NEOWISE, the Near-Earth Object Wide-field Infrared Survey Explorer, is a space telescope that detects, tracks and characterizes moving solar system objects, including near-Earth asteroids. It surveys the sky in infrared, which makes it particularly well-suited to observing very dark asteroids that do not reflect much visible light.
Originally launched as WISE in 2009, the telescope and its 4 infrared detectors were kept chilled inside a tank with frozen hydrogen-filled walls to prevent WISE from detecting its own heat. It scanned the sky for the nearest and coolest stars, the most luminous galaxies in the universe, and asteroids.
The spacecraft's hydrogen supply ran out as expected in 2010, rendering 2 of its detectors useless. After a 30-month hibernation, NASA reactivated the spacecraft as NEOWISE in 2013. The mission implemented a new data processing pipeline that was designed to work best on solar system objects that have detectable motion. NEOWISE is expected to operate until atmospheric drag shifts its orbit to the point where it will be unable to make observations without sunlight or reflected Earth light entering the telescope.

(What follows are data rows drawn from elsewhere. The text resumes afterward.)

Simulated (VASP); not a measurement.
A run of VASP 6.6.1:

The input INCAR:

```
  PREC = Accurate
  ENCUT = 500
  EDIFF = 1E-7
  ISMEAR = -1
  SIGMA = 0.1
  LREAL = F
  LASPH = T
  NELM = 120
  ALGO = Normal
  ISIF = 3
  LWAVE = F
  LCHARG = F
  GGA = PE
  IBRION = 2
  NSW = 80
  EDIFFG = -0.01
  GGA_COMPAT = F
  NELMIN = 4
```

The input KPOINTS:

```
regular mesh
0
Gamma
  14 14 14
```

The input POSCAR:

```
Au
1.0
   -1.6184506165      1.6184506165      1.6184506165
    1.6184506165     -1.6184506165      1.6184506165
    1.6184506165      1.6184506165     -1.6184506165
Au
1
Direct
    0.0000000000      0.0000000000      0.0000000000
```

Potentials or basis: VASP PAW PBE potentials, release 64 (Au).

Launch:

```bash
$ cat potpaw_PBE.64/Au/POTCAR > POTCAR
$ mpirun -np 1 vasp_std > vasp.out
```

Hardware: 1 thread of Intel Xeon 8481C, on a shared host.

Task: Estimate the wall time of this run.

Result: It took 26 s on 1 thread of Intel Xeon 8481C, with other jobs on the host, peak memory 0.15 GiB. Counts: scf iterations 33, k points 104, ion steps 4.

To find the most luminous galaxies in the universe
To find and study asteroids in our solar system
To better understand the evolution of planets, stars and galaxies
During its primary mission, WISE scanned the entire sky twice in infrared, snapping pictures of three-quarters of a billion objects. By February 2011, at the end of the primary mission and 4-month NEOWISE Post-Cryogenic Mission, the space telescope had detected more than 157,000 moving solar system objects that included at least 584 near-Earth objects, roughly 2,000 Jupiter Trojans, 18 Centaurs and scattered-disk objects, and about 120 comets. WISE also detected a handful of irregular satellites of Jupiter and Saturn, including Iapetus and Phoebe, as well as cometary dust trails and dust bands in the zodiacal cloud.
This top-down view of the solar system shows the positions on 15 December 2018 of all main belt asteroids (grey circles), near-Earth asteroids (green circles) and comets (yellow squares) detected by NEOWISE during its first 5 years of operations since reactivation.White circles show objects detected during the final week of year 5. The blue circles and points indicate the orbits and locations of Mercury, Venus and Mars. The Earth and its orbit are shown in cyan.
The overall goal of NEOWISE is to detect, track and characterize near-Earth asteroids. The goal of the 3-year primary mission, which started in December 2013, was to observe the entire sky 6 times using the telescope's remaining 2 infrared detectors.
Dimensions: 2.85 meters along telescope axis, 2 meters wide on solar panel axis, 1.7 meters deep.
Power: NEOWISE's fixed solar arrays can provide up to 551 watts of power; on average the spacecraft consumes 301 watts.
Cooling: WISE's cyrostat cooling system, which surrounds the telescope and its infrared detectors, used a primary and secondary frozen hydrogen tank to chill the telescope's two longer-wavelength detectors to less than 8 Kelvin. The hydrogen supply was expected to last 10 months, and lasted until roughly 10-and-a-half months after launch.
Orbit: WISE was launched into a 525-kilometer, circular, sun-synchronous polar orbit with an inclination of 97.5 degrees. Over time, atmospheric drag has caused it to drift into what is now a 481 x 487-kilometer orbit with an inclination of 97.4 degrees.
The orbit allows the spacecraft to stay in sunlight continuously, with its solar arrays face-on to the Sun while the telescope points perpendicular into space. As the spacecraft continues to drift, it will eventually be unable to observe without sunlight or reflected Earth light entering the telescope, which will end the mission.
Launch vehicle: Delta II 7320-10 from Vandenberg Air Force Base
WISE telescope design
A labeled schematic of the WISE / NEOWISE telescope's major components.
NEOWISE is equipped with a 40-centimeter-diameter telescope. Light from the telescope is routed to 4, 1-megapixel infrared detectors tuned to distinct wavelengths: 3.4, 4.6, 12, and 22 μm (designated W1, W2, W3, W4, respectively). After the telescope's frozen hydrogen supply ran out, only the shorter-wavelength 3.4 and 4.6 μm detectors remained usable.
WISE’s 1-million-pixel detectors were a vast improvement over the 1983 Infrared Astronomical Satellite’s 62-pixel detectors. The James Webb Space Telescope will improve on WISE with 4-million-pixel detectors in the 0.6 to 5 μm range, and 1-million pixel-detectors up to 28 μm.